For PayLedger, the scheduler first creates an immutable manifest:
settlement_date = 2026-04-05
input_epoch = ledger-snapshot-7811
source_partitions = shards 03, 11, 18, 27, 41
output_dataset = merchant_settlement_summary/v7811
Every later stage refers to that manifest, not to "whatever is in the database now." That one decision turns retries and backfills from guesswork into something a production team can reason about.
It also gives the team a clean answer when reality arrives late. If a bank partner sends a correction file at 03:15 UTC for a transfer that belonged to 2026-04-05, PayLedger does not patch yesterday's published dataset in place. It records the correction, decides whether finance needs a backfill or an adjustment entry, and produces a new versioned output with clear lineage. Without that discipline, "rerun the batch" quietly turns into "rewrite history in ways nobody can audit."
Part 2: Mechanism
Once the manifest exists, the pipeline behaves like a bounded dataflow graph. Each stage has a narrow responsibility, and each task can be retried because its input and output contract are explicit.
ledger snapshot manifest
-> shard-local scan and validation
-> merchant_id shuffle
-> settlement and reserve aggregation
-> data-quality checks
-> atomic publish of versioned output
The shard-local scan stage is where throughput begins. Each worker reads a contiguous slice of ledger files for one shard and one settlement date, filters out incomplete segments, and emits compact intermediate rows such as (merchant_id, gross_inflow, payout_total, reserve_delta, anomalies). Doing this reduction close to storage matters because shipping raw ledger events across the network would multiply shuffle volume for no benefit.
The shuffle stage then repartitions those intermediate rows by merchant_id so one reducer sees the full settlement picture for a merchant. This is the expensive part of many batch jobs, which is why partition choice matters so much. If one merchant is disproportionately large, that reducer becomes a straggler and the whole job's wall-clock time stretches around it. Throughput-oriented design means planning for skew up front: use pre-aggregation, separate oversized merchants into dedicated partitions, and make reducers spill safely to disk instead of failing the whole run when memory pressure spikes.
Correctness comes from publication discipline, not from hoping the DAG engine is magical. PayLedger tasks write intermediate output under attempt-specific paths, and the job publishes only after validation succeeds for every required partition:
def publish_batch_run(run):
if not run.all_required_partitions_succeeded():
raise RuntimeError("cannot publish incomplete settlement dataset")
version = f"v{run.input_epoch}"
write_success_marker(dataset="merchant_settlement_summary", version=version)
move_manifest_pointer(dataset="merchant_settlement_summary", version=version)

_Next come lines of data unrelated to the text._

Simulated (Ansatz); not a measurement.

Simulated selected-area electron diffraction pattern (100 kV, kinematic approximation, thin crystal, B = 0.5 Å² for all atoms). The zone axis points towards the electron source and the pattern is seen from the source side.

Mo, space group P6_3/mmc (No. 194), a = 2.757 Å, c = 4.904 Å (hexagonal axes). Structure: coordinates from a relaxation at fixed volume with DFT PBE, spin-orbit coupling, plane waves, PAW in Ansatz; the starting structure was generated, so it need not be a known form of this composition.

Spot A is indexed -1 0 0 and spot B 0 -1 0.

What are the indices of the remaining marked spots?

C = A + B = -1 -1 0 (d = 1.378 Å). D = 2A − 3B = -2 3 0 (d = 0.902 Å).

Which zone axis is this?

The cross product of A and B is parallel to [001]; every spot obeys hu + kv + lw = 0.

Consumers read the dataset version named by the manifest pointer. They never read half-written partitions. That is the operational difference between "the batch job finished enough tasks" and "the batch output is safe to treat as canonical for this input slice."
Part 3: Implications and Trade-offs
The win is easy to see once the pipeline is running. The support dashboard loads yesterday's settlement summary from one published table instead of triggering a fresh cross-shard fan-out. Finance exports can be regenerated by pointing at the same versioned dataset. Backfills are possible because the system can rerun 2026-04-05 against ledger-snapshot-7811 and compare the resulting checksum to the published version instead of arguing about which mutable source tables changed after the original close.
The cost is that freshness becomes scheduled rather than continuous. If an account enters reserve review at 14:03 UTC, the nightly settlement dataset will not reflect that until the next run unless PayLedger also maintains a lower-latency path. Batch pipelines also concentrate failure into fewer, larger jobs. A bad schema change, a skewed partition, or a missing snapshot can delay an entire reporting cycle instead of degrading one request at a time. That trade-off is often worth it, but only when the product contract admits stale-by-design outputs and the team invests in manifests, lineage, validation, and atomic publish semantics.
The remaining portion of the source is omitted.